[Tex/LaTex] Generate a merged LaTeX file, with \input code in place

includeinput

I'm currently working on an experiment that involves re-typesetting a digitized physical book from OCRed images. For various reasons involving the workflow, the resulting project architecture is a "backbone" LaTeX document containing a series of \input{page0000.tex} lines, one for each page image of the original book.

It seems like it should be trivial, but I must not have stumbled on the correct keywords: I'd like to be able to generate a single, monolithic LaTeX file, where the \input{} code has been replaced by the file contents—but not replacing the \included files. In other words: something to stitch together the pages into a single run-on LaTeX file.

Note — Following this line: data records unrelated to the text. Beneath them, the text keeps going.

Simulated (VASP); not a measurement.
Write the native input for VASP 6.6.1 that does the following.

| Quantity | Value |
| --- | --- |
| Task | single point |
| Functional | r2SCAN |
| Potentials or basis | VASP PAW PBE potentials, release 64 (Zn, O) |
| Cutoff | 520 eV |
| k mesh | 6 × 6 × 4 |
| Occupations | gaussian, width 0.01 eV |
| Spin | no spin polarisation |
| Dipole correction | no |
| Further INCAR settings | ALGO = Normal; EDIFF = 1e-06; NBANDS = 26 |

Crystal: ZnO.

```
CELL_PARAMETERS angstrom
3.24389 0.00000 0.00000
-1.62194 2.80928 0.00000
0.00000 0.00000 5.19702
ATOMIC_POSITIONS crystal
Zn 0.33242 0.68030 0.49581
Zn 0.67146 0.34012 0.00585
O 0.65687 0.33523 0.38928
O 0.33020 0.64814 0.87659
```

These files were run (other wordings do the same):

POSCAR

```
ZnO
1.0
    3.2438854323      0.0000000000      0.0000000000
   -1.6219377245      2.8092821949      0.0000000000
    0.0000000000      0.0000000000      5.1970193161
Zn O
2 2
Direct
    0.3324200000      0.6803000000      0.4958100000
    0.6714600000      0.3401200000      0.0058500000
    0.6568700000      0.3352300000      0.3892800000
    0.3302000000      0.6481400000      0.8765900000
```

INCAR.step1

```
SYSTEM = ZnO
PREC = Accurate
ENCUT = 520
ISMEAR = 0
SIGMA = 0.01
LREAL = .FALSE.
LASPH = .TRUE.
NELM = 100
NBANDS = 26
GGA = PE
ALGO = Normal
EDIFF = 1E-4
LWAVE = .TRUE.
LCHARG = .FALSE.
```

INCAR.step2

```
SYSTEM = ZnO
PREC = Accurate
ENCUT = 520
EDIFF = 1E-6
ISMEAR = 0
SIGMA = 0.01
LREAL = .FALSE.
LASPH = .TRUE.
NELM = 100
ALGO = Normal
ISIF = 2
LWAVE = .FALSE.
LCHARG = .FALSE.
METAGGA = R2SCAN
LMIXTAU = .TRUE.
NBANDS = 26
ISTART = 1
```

I could do it rather simply in Ruby, but I just have to think there's a pure TeX (cli?) solution.

Best Answer

I'd use cat. But since you asked for a TeX implementation, here you go.

\endlinechar=-1
\newread\in
\newwrite\out
\message{Please enter input file name: }
\read16to\inname
\openin\in=\inname \relax
\ifeof\in
        \immediate\write16{Failed to open \inname.}
        \expandafter\end
\fi
\message{Please enter output file name: }
\read16to\outname
\immediate\openout\out=\outname \relax
\begingroup
\catcode`@0
\catcode`(1
\catcode`)2
\catcode`\{12
\catcode`\}12
\catcode`I12
\catcode`N12
\catcode`P12
\catcode`U12
\catcode`T12
\catcode`\\12
@lowercase(
        @gdef@dosplitline#1\INPUT{#2}#3@splitsentinal(@def@ante(#1)@def@file(#2)@def@post(#3))
        @gdef@splitline(@expandafter@dosplitline@line\INPUT{@sentinal}@splitsentinal)
)
@endgroup
\def\splitpost{\expandafter\dosplitline\post\splitsentinal}
\def\sentinal{\sentinal}
\catcode`\%12
\def\processline{
        \ifx\file\sentinal
                \immediate\write\out{\ante}
                \let\temp\relax
        \else
                \immediate\write\out{\ante%}
                \let\temp\processline
                \copyfile
                \splitpost
                \ifx\empty\ante
                        \ifx\file\sentinal
                                \let\temp\relax
                        \fi
                \fi
        \fi
        \temp
}
\newread\f
\def\copyfile{
        \openin\f=\file\relax
        \ifeof\f
                \immediate\write16{Failed to open \file. Continuing.}
        \else
                \begingroup
                \loop
                        \readline\f to\line
                        \unless\ifeof\f
                        \immediate\write\out{\line}
                \repeat
                \endgroup
                \closein\f
        \fi
}

\loop
        \readline\in to\line
        \unless\ifeof\in
        \splitline
        \processline
\repeat
\closein\in
\immediate\closeout\out
\end

You need to use e-TeX (pdfTeX would work) to run this. It will ask you for the name of the master file and for the name of the output file:

$ etex merge
This is pdfTeX, Version 3.1415926-1.40.11 (TeX Live 2010)
 restricted \write18 enabled.
entering extended mode
(./merge.tex Please enter input file name: 
\inname=base
Please enter output file name: 
\outname=output
 )
No pages of output.
Transcript written on merge.log.

Here, I entered base and output to the queries and it read base.tex and produced output.tex.

It isn't perfect. Spaces after \input{foo} are lost, but you can replace \input{foo} bar with \input{foo}{} bar to keep them. Also, it assumes that % is always a comment, at least on \input lines.

Here's my one test example.

\documentclass{article}
\begin{document}
\input{a}

asdf \input{b}\input{c}{} \input{d}{}
\input{e}{} asdf
\end{document}

a.tex through e.tex consist of a single letter, A through E, respectively. Here's the output.

\documentclass{article}
\begin{document}
%
A

asdf %
B
%
C
{} %
D
{}
%
E
{} asdf
\end{document}

Note that \input replacement is not recursive, although it probably could be, at least up to depth 14 (which would hit the maximum number of TeX input streams—unless e-TeX supports more).

Finally, this is totally ridiculous. Don't use it. Use something meant for dealing with files instead.